Another truly bad idea
Michael Barone blog

The mainstream media is suggesting that John Roberts stands against equal pay for women. "Roberts scoffed at equal-pay theory," reads the headline in USA Today. Actually, the story makes clear that what Roberts opposed was "comparable worth," a truly bad idea cooked up by feminists in the late 1970s and 1980s. Here is the explanation offered by Amy Scott on National Public Radio. (The NPR link no longer works.)

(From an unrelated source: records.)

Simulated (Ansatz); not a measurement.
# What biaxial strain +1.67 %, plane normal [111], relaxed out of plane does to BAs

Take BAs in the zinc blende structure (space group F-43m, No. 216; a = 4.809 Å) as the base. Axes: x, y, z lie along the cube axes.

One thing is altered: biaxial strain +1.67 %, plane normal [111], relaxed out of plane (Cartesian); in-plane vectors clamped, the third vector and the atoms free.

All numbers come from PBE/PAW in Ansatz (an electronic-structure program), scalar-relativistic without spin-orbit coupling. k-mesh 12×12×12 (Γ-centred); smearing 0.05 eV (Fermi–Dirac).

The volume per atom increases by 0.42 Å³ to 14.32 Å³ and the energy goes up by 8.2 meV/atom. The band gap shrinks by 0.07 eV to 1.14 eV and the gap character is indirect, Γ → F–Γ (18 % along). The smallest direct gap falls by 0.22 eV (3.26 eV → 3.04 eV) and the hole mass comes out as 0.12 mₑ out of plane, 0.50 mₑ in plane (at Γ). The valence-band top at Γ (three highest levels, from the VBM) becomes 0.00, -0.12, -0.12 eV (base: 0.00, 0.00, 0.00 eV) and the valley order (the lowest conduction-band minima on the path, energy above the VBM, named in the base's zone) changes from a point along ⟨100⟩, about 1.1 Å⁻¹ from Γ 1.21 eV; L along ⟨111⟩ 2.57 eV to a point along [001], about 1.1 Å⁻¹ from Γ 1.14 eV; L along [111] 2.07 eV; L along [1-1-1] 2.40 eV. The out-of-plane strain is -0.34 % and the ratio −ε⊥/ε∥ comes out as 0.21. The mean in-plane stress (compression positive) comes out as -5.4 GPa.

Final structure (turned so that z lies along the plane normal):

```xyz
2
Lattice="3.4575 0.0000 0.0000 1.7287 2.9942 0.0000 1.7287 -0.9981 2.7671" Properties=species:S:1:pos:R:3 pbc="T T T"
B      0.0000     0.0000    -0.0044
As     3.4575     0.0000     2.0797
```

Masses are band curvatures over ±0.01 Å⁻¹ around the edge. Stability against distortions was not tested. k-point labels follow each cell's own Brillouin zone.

"In the early 1980s an idea caught on: What if you paid laundry workers, who tended to be women, as much as truck drivers, who tended to be men? The wage gap between male- and female-dominated jobs would shrink."
Sounds ducky, doesn't it?

But consider what it means. "What if you paid . . . ?" But who is "you"? Wages are set in the economic marketplace (or, for the 8 percent of private sector workers in unions, by union contract). A comparable worth law would have required wages to be set by some kind of board of experts, who would decide what each job was "worth." Presumably their decisions would be reviewed by courts; wages would often be set by judges. Little wonder that Roberts called comparable worth a "radical redistributive concept." The market sets wages by supply and demand; comparable worth would have them set by bureaucrats and judges. End result: The private sector would have the efficiency of civil service, in which wages are set by something in the nature of comparable worth. Almost every sensible person knows this is a terrible idea. As a high official in the Clinton administration involved in Al Gore's Reinventing Government program once told me, "No rational person would choose civil service as the way to manage a large organization."

But don't take my word on comparable worth. Look what happened when the Clinton administration took office and, for two years, the executive and legislative branches were controlled by Democrats. So far as I know, no significant effort was made to enact a comparable worth program. The Clinton administration was staffed with a lot of smart women, almost all of them feminists of one stripe or another, well educated and knowledgeable about government. Did Health and Human Services Secretary Donna Shalala, one such person, push for comparable worth? Did first lady Hillary Rodham Clinton? Did Attorney General Janet Reno? If so, I missed it.

As it happens, the workings of the economic marketplace, plus perhaps laws predating Roberts's memo banning discrimination based on sex, have steadily reduced the wage gap between men and women. The Clinton people were smart enough to know that you didn't need to bureaucratize the entire private sector economy to do so.

To assert that Roberts's comments on comparable worth mean he is opposed to equal pay or that he is out of the mainstream because of his opposition to comparable worth is absurd. To say that, you would have to say the same thing about dozens of high officials in the Clinton administration, as well as of leading Democratic members of Congress.